HONG KONG (Reuters) - China’s yuan slipped against the U.S. dollar on Friday, even amid a stronger midpoint and support from state banks.
The People’s Bank of China set the midpoint rate at 6.8909 per dollar prior to market open, firmer than the previous fix 6.9141.
The spot market opened at 6.9050 per dollar and was changing hands at 6.8974 at midday, 73 pips weaker than the previous late session close and 0.09 percent easier than the midpoint.
“The yuan is quite steady in the morning as state banks are offering dollars in the market,” said a trader at a Chinese bank in Shanghai.
Spot yuan changed hands within a narrow range between 6.9070 and 6.8976 per dollar in morning trade.
The spot rate is currently allowed to trade with a range 2 percent above or below the official fixing on any given day.
The trader said the move to dampen yuan short-sellers at the beginning of the year may not change the yuan’s long-term downtrend as the dollar is expected to remain strong this year, although the pace of its depreciation will likely be controlled.
China’s patchy economic outlook has weighed on the renminbi. The country’s massive export engine sputtered for the second year in a row in 2016 as it now confronts the possibility of a trade war with the United States.
Emerging market currencies, however, got some reprieve this week as the dollar rally lost momentum after U.S. President-elect Donald Trump’s news conference disappointed some investors expecting more details on his fiscal spending and tax plans.
The Thomson Reuters/HKEX Global CNH index, which tracks the offshore yuan against a basket of currencies on a daily basis, stood at 96.08, firmer than the previous day’s 95.74.

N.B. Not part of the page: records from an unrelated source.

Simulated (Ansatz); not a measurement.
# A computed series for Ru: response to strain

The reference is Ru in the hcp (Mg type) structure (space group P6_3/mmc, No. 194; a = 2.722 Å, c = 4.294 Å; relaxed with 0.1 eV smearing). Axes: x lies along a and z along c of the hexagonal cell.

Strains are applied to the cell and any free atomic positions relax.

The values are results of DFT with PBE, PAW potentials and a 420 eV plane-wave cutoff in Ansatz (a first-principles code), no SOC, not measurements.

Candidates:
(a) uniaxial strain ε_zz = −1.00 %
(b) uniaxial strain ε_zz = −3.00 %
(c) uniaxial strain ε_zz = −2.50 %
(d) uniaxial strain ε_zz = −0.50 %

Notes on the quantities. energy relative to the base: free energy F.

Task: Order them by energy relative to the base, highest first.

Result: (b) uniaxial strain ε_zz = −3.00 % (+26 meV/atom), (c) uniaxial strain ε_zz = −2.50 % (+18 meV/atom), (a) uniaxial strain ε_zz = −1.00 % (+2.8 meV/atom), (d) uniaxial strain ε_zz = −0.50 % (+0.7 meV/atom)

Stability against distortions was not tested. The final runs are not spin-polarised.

The global dollar index rose to 101.49 from the previous close of 101.35.
The offshore yuan was trading 0.55 percent stronger than the onshore spot at 6.8599 per dollar. The spread between onshore and offshore yuan spot was around 300 pips.
The overnight yuan borrowing rate in Hong Kong was fixed at 7.57 percent on Friday, higher than Thursday’s 2.69 percent, due partly to volatile market conditions after offshore rates spiked this month.
Market players say the shrinking offshore yuan pool suggests that short-term yuan borrowing rate can be easily affected by fund flows and will be subjected to more volatility in the coming months, especially ahead of the Lunar New Year.
Offshore one-year non-deliverable forwards contracts (NDFs), considered the best available proxy for forward-looking market expectations of the yuan’s value, traded at 7.1635, or -3.81 percent weaker than the midpoint.
One-year NDFs are settled against the midpoint, not the spot rate.